What is Data Analysis? Collecting data, reviewing the data, and making inferences from the data is data analysis. Analyzing data is important in continuous improvement. Data allows you to make sound decisions about the process, product or service.

This Data Analysis Video teaches you the basic tools for understanding, summarizing, and making future predictions with your collected data. Includes MS Excel templates.

What is Data analysis? It is a scientific approach to improvement. Simple data analysis comes down to two terms. I talk about these two terms on this page.

Data comes from everywhere. There is process data, product data, financial data, mechanical data, electrical data, and service data. Every organization improves with their own set of data. If you can’t measure it, you can’t improve it.
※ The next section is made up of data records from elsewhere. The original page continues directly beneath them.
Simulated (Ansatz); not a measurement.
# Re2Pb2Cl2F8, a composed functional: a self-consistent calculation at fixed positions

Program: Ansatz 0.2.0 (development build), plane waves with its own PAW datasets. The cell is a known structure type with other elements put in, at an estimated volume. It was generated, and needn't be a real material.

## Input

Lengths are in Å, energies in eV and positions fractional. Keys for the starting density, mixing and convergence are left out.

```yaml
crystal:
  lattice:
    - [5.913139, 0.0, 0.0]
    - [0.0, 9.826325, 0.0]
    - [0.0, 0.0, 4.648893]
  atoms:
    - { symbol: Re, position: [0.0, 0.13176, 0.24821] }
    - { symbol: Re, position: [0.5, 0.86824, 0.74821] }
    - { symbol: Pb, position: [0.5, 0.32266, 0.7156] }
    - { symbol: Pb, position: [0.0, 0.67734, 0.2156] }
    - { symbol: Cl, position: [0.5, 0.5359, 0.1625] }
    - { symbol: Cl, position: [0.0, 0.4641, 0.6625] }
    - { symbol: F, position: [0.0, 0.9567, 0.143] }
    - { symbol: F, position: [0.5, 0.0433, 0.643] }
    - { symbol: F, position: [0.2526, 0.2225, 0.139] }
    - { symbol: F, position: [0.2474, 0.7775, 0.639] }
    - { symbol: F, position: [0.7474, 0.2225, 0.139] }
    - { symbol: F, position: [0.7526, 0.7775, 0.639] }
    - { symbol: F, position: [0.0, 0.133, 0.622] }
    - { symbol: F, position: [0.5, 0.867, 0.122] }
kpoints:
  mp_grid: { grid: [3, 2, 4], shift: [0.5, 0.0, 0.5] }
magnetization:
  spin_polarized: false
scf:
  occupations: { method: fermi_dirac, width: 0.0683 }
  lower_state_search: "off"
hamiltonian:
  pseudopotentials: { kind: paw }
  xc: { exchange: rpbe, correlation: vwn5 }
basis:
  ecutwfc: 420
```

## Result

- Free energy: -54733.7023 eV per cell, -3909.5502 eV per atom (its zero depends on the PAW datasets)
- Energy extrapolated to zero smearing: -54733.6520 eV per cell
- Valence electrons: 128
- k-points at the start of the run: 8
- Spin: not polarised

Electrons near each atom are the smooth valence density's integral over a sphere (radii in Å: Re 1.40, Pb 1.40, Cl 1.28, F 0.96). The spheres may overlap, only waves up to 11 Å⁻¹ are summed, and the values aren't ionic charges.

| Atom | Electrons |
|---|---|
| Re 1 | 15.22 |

The best thing about data is that most data follows the same patterns. Simple statistics can be used to analyze the data. The term statistics seems to scare people. But really, it is quite simple and data analysis in excel is easy.

Let’s start with the types of data. There are two types of data.

- Variable
- Attribute

To answer the question - What is data analysis? You have to understand the difference between these two types of data.

Variable data comes from a measurement. This is an actual number.

Examples of the measurement include test scores, weight, length, width, thickness, sales dollars, profit, cycle time, pH, plating thickness, tensile strength, tension, diameter etc. Cad drawings will have many measurements. Financial data includes purchasing costs, sales volume, profits, sales growth etc.

Attribute data is go / no go, yes / no or good / bad. Attribute data tracks conformance vs nonconformance. It is used when classifying defects. For example, a manufacture that makes glassware may classify defects as broken glass, thin glass, scratches, misshaped, etc.

The result of a variable data measurement could be an attribute. Lets say your measuring the glass thickness and the glass measures below the specification for thickness. You call this defective glass as thin glass. You reject the glass for thin glass. Thin glass is an attribute.

Suppose you measure 100 glasses for thickness and 10 of them were thin class. Then the attribute data for the 100 glasses are 90 are good and 10 are defective for thin glass.

The first step of data analysis is to collect the data. Below is a table of the length of a 2 foot speaker. I went out and measured 100 units of a total of 1000 speakers. The unit is in inches.

What is data analysis or what can we infer from this data? Well, there are many points in the 21 and 22 inches. That is about it.

To make more sense of the data we need to sort it. The below table sorts the data from low to high.

The first statistical term that we can easily calculate is the range.**Range**: = Maximum – Minimum or 22.6 – 21.2 = 1.4

The next thing we can calculate is the average. The average is the center point of the data. There are three types of averages

- Mean
- Mode
- Median

The most common average used is the mean.

**Mean** : Sum of all the numbers divided by the number of numbers

2199.55 / 100 = 21.9955

**Mode** is the number that repeats the most in the data set. 22 repeats 12 times. It is the mode

**Median** is the number that is in the center of the data set. There is 2 numbers in the center of this data set. Both are 22, the median is 22.

What is Data Analysis? We can take the data and make a histogram.

- A histogram is visual representation of the data.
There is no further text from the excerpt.